I know the standard way of finding the asymptotic distribution of the OLS estimator in a linear regression. Suppose
$$ y_i = x_i'\beta + u_i$$ where $u_i |X = x_i\sim N(0,\sigma^2)$.
Let $\hat{\beta}$ denote the OLS estimator of $\beta$. I know that
$$ \sqrt{n}(\hat{\beta} - \beta) \overset{d}\to N(0,\sigma^2 Q^{-1})$$ where $Q$ is the probability limit of $X'X$, as shown in page 17 of this document.

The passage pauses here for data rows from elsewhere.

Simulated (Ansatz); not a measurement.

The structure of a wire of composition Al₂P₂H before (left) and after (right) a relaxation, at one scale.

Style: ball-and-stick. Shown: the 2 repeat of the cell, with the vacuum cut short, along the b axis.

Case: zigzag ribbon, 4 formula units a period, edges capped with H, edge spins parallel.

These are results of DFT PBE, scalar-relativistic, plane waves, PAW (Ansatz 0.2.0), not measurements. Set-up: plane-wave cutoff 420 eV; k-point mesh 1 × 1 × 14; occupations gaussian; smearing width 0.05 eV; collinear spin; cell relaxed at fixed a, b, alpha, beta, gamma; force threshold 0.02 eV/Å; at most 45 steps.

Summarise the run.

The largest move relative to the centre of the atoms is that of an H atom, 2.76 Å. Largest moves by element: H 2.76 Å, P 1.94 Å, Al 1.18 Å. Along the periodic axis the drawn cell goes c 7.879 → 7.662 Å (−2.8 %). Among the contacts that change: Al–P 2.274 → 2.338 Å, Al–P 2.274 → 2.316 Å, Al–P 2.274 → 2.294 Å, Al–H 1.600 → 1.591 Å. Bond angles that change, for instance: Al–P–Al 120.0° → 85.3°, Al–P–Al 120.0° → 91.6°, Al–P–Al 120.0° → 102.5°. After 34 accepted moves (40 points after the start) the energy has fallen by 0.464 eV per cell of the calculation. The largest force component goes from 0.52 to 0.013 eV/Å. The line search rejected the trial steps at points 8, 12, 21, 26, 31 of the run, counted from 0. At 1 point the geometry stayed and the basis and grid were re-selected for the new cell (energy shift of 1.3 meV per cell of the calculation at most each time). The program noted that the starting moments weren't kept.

However, what's wrong with my attempt to derive the asymptotic distribution?
The CLT tells me
$$\sqrt{n} (\hat{\beta} - \beta) \overset{d}\to N(0, \mathrm{var}(\hat{\beta}))$$
Then define $U = [u_1, u_2, \dots, u_n]'$.
\begin{align} \mathrm{var}(\hat{\beta}) &= E[(\hat{\beta} - \beta)^2 ] \\ &= E[( (X'X)^{-1}(X'U)) ( (X'X)^{-1}(X'U))'] \\ &= E[( (X'X)^{-1}(X'U)(U'X)(X'X)^{-1}] \\ &= E\bigg[(X'X)^{-1}\big(\sum_{i=1}^{n} x_i x_i' u_i^2 \big)(X'X)^{-1} \bigg] \\ &= E\bigg[(X'X)^{-1}\big(\sum_{i=1}^{n} x_i x_i' E[u_i^2|X] \big)(X'X)^{-1} \bigg] \\ &= E\bigg[(X'X)^{-1}\big(\sum_{i=1}^{n} x_i x_i'\big)(X'X)^{-1} \bigg]\sigma^2 \\ &= E\bigg[(X'X)^{-1}X'X(X'X)^{-1} \bigg]\sigma^2 \\ &= E[(X'X)^{-1}] \sigma^2 \end{align}
Obviously $E[(X'X)^{-1}] \neq Q^{-1}$, by Jensen's inequality. What went wrong?
That's because $$ \sqrt{n} (\hat{\beta}_n - \beta) \overset{d}{\not\to} N(0, \operatorname{Var}(\hat{\beta}_n)). $$ Instead, $$ \sqrt{n} (\hat{\beta}_n - \beta)\xrightarrow{d}N(0,\Sigma), $$ where $$ \Sigma=Q^{-1}\operatorname{Var}(x_1u_1)Q^{-1}=\sigma^2Q^{-1}QQ^{-1}=\sigma^2Q^{-1} $$ and $Q=\operatorname{plim}n^{-1}\sum_{i=1}^n x_ix_i^{\top}$.